Animation : Youtube as a distribution model for animated series by Kevin Jackson

Kevin Jackson

Youtube as a distribution model for animated series

Question: What do you think of Youtube as a distribution model for an animated series? One can spend years pitching their project before finding success. Are there any success stories of persons or studios that went the Youtube route and became successful with their series?

Success would look like either gaining so many followers and views that the Youtube revenue and merchandising revenue, sustains the series or a network picks up their animation for development and distribution.
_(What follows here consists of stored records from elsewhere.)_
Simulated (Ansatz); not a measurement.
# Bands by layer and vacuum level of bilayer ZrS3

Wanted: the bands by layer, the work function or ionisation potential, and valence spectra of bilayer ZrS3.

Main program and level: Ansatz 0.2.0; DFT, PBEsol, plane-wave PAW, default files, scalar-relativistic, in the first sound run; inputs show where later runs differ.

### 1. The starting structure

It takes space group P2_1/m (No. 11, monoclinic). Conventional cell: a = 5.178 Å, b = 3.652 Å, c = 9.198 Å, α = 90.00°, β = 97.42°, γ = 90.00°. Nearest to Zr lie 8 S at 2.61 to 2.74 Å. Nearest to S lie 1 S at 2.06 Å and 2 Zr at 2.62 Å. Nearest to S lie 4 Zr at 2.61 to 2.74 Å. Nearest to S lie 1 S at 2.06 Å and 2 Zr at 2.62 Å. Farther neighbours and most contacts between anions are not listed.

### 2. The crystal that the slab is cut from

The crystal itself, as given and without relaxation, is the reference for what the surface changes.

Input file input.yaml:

I think Bee and Puppy Cat and RWBY come to mind, but are those just lucky instances and what about kids animation. How well do those work on Youtube to be able to earn enough revenue to sustain the production?

Maurice Vaughan

I think YouTube is a great distribution model for an animated series, Kevin Jackson. There are animated series on YouTube that get a lot of views. Some series get A TONNNN of views (the more well-known series). I watch animated series on YouTube more than I watch animated series on streamers.

Sari Eliza

Hazbin Hotel, Lackadaisy, Digital Circus, even Hullabaloo...many independent/freelancers are seeing YouTube for long-series animation over the streaming services in its growing crisis. All it needs, as Mike Disa strongly lectured at his last webinar, is a proper business structural strategy. Perhaps these articles from Cartoon Brew will help:

https://www.cartoonbrew.com/streaming/7-tips-for-building-a-successful-a...

https://www.cartoonbrew.com/interviews/the-amazing-digital-circus-creato...

https://www.cartoonbrew.com/internet-video/theodd1sout-let-me-explain-st...

Mike Boas

Making money on YouTube is a long shot, but you can use it to build your audience. Once you have a community, then you work to convert followers to paid subscribers on Patreon or Substack.

Kumar Sambhav

agree with Mike Boas youtube is a bully now, not only you have to upload your content there but pay them to to be seen , So it can be part of your strategy , get tons n tons of views and migrate those users into your own ecosystem. so that you don't loose them when YT decides to update their algorithm.

Mike Boas

How does one “pay YouTube to be seen”?

I know that’s the Facebook model, but haven’t seen it at YouTube.

Claire Dodin

That's what I'm trying to do with my channel: https://www.youtube.com/@thehighmeows But it's very hard, and nearly 3 years into it I'm not making anywhere near what it costs me, I'm just hoping it will change as I'm so invested at this point that there's no turning back. Be ready for the long game if you go into it.

Kumar Sambhav

Mike Boas in google ads you see an option to promote you videos, it also give option to name you competitor so that you tube can put your video on top of their competitions

Daniel Husbands

It may take some time before Youtube covers productions cost, but as has been previously mentioned it is a great way to see if what you've got can attract an audience. Sometimes a great idea is before it's time, or only a great idea to the creator. Getting out in front of people will help to determine if you have a project with legs or you need to move on to the next. I would give Youtube a run, but continue to pitch. As your audience grows you'll have better positioning should someone check you out.

Mike Boas

Ok Kamar, I see what you mean. That sounds like advertising, not affecting number of times the algorithm promotes your video in searches. A slight distinction in my mind.

I’ll also say that putting animation on YouTube is not enough to build an audience. Grassroots community building would involve social media, email newsletters, patreon, discord, etc.

Kumar Sambhav

Mike Boas Yes Youtube is a good way to promote your content to get some early traction to show engagement with your content to your investors, the 2d Anime teaser i posted recently , that IP is on tiktok only , and they are killing it, they are producing a show cuz they are super hit on Tiktok.

Bob Harper

Youtube is viable for getting your work out there, and if you can build an audience to attract sponsors, then you have a better shot of making money. Whether it is YouTube, Roku etc. the future of entertainment will be indies finding a way to get their work somewhere as the industry continues to implode. If you can afford to produce it and get it out there, that's better than pitching for years and having it sit still on your hard drive. But you have to promote it, advertise it, and just hope that it will get discovered if you want any chance of financial success.

Geoff Hall

Has anyone tried to, or successfully used Crunchyroll?